SK Players of the day: Kane Williamson and Tom Latham's fluent show on Day 2 of the Kanpur Test
The brouhaha that surrounds every home Test that India play has started creating a bit of a nuisance. On a good first day track, India, after having begun well, gave the advantage away to the Kiwis towards the end of the second session and throughout the third season, to finish at 291/9 at Stumps. Immediately, questions were being raised about the surface on which the game was played, to an extent that the curator, Shiv Kumar, had to come out and defend the wicket that was prepared.
It was on the second day that his words rang a bell in everyone’s ears when two New Zealand batsmen applied themselves better than any Indian batsman had on day 1 and batted for two sessions without being dismissed. Tom Latham – Martin Guptill’s junior opening partner – and Kane Williamson, who could well be hailed as one of the best top-order batsmen in world cricket at the moment, took their team from 35/1 in the first session to 152/1 at Stumps.

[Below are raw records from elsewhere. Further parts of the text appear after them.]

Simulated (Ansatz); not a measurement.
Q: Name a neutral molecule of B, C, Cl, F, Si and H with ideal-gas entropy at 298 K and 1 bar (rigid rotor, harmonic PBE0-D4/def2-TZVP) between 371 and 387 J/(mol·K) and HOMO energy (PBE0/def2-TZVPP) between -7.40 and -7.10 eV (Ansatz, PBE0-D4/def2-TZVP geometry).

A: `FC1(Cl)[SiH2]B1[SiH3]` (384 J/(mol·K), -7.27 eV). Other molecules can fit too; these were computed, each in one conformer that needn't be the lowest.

Although India ended the day still pondering over the team selection and thinking whether they were one bowler short, at the start of the day, it was India’s highest wicket-taker in 2016, (who is also the highest run-scorer this year) Ravichandran Ashwin, and his partner-in-crime Ravindra Jadeja, who were the topics of discussion. New Zealand’s perceived weakness against spin was talked about and so was the possibility of India’s first innings score being enough for the game, after reminiscing the match results against South Africa last year.
Williamson and Latham thwart the spin threat
What was not given a second thought, though, was the class that Williamson possessed, and while anything is possible on the remaining three days, the way the New Zealand captain batted on Day 2 is enough substance to prove that the Indians aren’t going to spin the web around him that easily. More importantly, and perhaps more surprisingly, it was Latham’s innings that helped shape up the game.
It wasn’t just the fluent strokeplay or the ability to put bad balls for boundaries that set them apart. Rather, it was their continuous rotation of the strike that made the difference and spoiled the plans that Kohli and his bowlers devised at different stages.
Williamson’s defence was a treat to watch, especially how he read the length early, covered the line of the ball and presented the full face of the bat. The only thing that gave him away was his reaction after he nicked a Jadeja delivery to the keeper, even as the umpire failed to spot that. Other than that, throughout his 115-ball innings, the skipper looked supremely confident in his strokeplay.
Latham, on the other hand, was surprisingly good against spin. While the odd delivery that spun sharply and bounced did beat his bat, but barring the bat-pad to KL Rahul – which hit the Indian fielder’s helmet, before resting in his hands – Latham’s innings was solid. He used the sweep shot to good effect, and whenever there was a hint of space offered outside off, the Kiwi was quick to latch on to it.
Equally good against the pacers
Together, Williamson and Latham put up an unbeaten stand of 117 runs for the second wicket and finished with scores of 65 and 56 to their names respectively. Incidentally, this was the first 100-run stand by a foreign batting pair on Indian soil since 2013.
It wasn’t just the spinners that were dealt with. The pacers as well, in Umesh Yadav and Mohammad Shami, were negotiated with some skill. While Shami and Umesh were given only a few overs with the new ball, when they were brought back with the old ball, to extract whatever reverse swing that was on offer, the Kiwi duo was up for it too.
Shami was slammed straight down the ground on one occasion, and was clipped off the pads towards square leg on another by Latham, while Williamson pulled an Umesh Yadav short ball, that was barely waist high, with some disdain through midwicket.
There was a short span of a morale-boosting victory for the Kiwis, when Murali Vijay, for one over, was asked to conjure up a golden arm. He produced a peach – a ball that pitched full and just on off and spun sharply away from the left-handed Latham – but immediately followed it with a short and wide ball that was thumped through the covers for four.
That was that for Vijay, as far as bowling his off-spinners was concerned, and the tired Indian bowlers went to tea with absolutely no success in the second session.